Re: Abraham Krzepicki

Posted: Fri Nov 28, 2025 5:51 pm
by pilgrimofdark
I missed it earlier, but the official English translation is here: https://cbj.jhi.pl/documents/1283768/271/

They refer to it as "abridged and slightly altered, unfinished testimony." In a footnote they disclose it's handwritten by two people.

Re: Abraham Krzepicki

Posted: Wed Dec 03, 2025 3:12 pm
by pilgrimofdark
The Ringelblum Archive has an official English translation that matches more accurately the 577-page Yiddish notebook.

It includes page numbers corresponding to the Yiddish notebook, which Donat's translation doesn't have, even though it's basically just Donat's translation.

A few more observations.

The first notebook is Auerbach's introduction, with a lot of heavy editing in the margins.

The second notebook starts with a Table of Contents.

There are a number of interpolated pages in the first two notebooks: 17c, 17d, 206a, etc.

There are also many passages crossed out in the notebook. Some of these are referred to in footnotes, but definitely not all.

Then the last 35-page document is called "Treblinka - Supplement," and that matches the page numbers of the final Yiddish notebook.

Re: Abraham Krzepicki

Posted: Mon Dec 08, 2025 6:16 pm
by pilgrimofdark
The Central Jewish Library believes it is likely the sketch of Treblinka on this postcard was drawn by Krzepicki.

Image

ARG II 369
Absender:
Hersz Manyszewicz
Stoczek Wegrowski

To:
Mr Jankiel Goltsztejn
Warsaw
Gesia Street 30, flat 40

My dearest,
I have not heard from you for so many weeks. I beg of you to write back and tell me how you are doing as soon as you get this postcard.
I can't make sense of the chronology.

They say Krzepicki spent a month in Węgrów after his escape, which was on September 13.

How does this postcard get stamped on September 9 from a person with an address in Węgrów? It's too early for Krzepicki to be there, if he was indeed at Treblinka.

Maybe the postcard was sent from Treblinka by a person at Treblinka who used to live in Węgrów, and Krzepicki sketched the map on this other person's postcard?

Or Krzepicki isn't the one who drew the map.

I'm missing something else entirely.

Re: Abraham Krzepicki

Posted: Mon Dec 08, 2025 6:38 pm
by Stubble
Wait, mail went to Treblinka II?

Re: Abraham Krzepicki

Posted: Thu Dec 11, 2025 3:53 am
by Archie
Stubble wrote: Mon Dec 08, 2025 6:38 pm Wait, mail went to Treblinka II?
That's actually a classic Holocaust meme. The orthodox spin on it is that the Nazis sent fake postcards to Warsaw from "resettled" Jews. This was supposedly a trick to convince the remaining Jews to get on the train. To keep everything secret.
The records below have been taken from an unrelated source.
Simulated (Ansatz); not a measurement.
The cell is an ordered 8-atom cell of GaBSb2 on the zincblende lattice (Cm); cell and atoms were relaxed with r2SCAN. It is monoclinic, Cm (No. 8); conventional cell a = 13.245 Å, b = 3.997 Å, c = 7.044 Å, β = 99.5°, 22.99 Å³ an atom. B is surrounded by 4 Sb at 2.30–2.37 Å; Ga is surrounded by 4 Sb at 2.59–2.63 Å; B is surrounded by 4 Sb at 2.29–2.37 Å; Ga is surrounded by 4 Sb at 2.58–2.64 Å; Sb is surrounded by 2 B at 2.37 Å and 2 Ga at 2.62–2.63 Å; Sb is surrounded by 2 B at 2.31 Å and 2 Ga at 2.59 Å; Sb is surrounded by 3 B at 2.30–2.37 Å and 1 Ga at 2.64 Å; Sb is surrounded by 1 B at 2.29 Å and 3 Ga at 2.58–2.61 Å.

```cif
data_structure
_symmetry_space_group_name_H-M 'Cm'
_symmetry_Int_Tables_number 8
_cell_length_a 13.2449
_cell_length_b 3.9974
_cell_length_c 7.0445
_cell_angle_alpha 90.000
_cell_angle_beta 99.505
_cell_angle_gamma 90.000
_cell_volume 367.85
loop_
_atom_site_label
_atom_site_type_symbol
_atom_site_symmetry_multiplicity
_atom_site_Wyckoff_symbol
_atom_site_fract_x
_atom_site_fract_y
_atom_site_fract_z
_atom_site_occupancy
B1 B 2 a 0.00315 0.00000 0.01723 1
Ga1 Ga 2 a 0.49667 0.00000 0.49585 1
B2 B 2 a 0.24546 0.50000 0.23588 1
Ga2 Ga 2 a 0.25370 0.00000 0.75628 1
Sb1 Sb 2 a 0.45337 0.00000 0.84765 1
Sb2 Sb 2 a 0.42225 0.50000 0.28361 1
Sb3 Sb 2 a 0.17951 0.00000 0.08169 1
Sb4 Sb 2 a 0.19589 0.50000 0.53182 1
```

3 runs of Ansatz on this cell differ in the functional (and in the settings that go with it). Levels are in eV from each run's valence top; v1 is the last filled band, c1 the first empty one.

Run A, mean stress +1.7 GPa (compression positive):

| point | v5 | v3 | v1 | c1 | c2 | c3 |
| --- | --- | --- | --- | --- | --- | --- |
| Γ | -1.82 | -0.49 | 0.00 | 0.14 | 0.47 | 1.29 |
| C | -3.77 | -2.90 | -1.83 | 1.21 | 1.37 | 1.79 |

Oif der Vach (underground Jewish newspaper), 20 Sep 1942 (quoted in Arad, 292-294)
During the first week of the “deportation Aktion” Warsaw was flooded with greetings from the deported Jews. The greetings arrived from Białystok, Brest Litovsk, Kosov, Malkinia, Pinsk, Smolensk. All this was a lie. All the trains with the Warsaw Jews went to Treblinka, where the Jews were murdered in the most cruel way. The letters and greetings came from people who succeeded in escaping from the trains or from the camp. It is possible that in the beginning, from the first transports, some of the Warsaw Jews were sent to Brest-Litovsk or Pinsk, in order that their greetings would mislead, deceive, and provoke false illusions among the Jews in Warsaw. Actually, what was the fate of the deported Jews? We know it from the stories of the Poles and of those Jews who succeeded in escaping from the trains or from Treblinka…
The article goes on to describe a gas chamber with a trap door. Note that technically this mail was not sent from Treblinka but rather from people who were in Treblinka.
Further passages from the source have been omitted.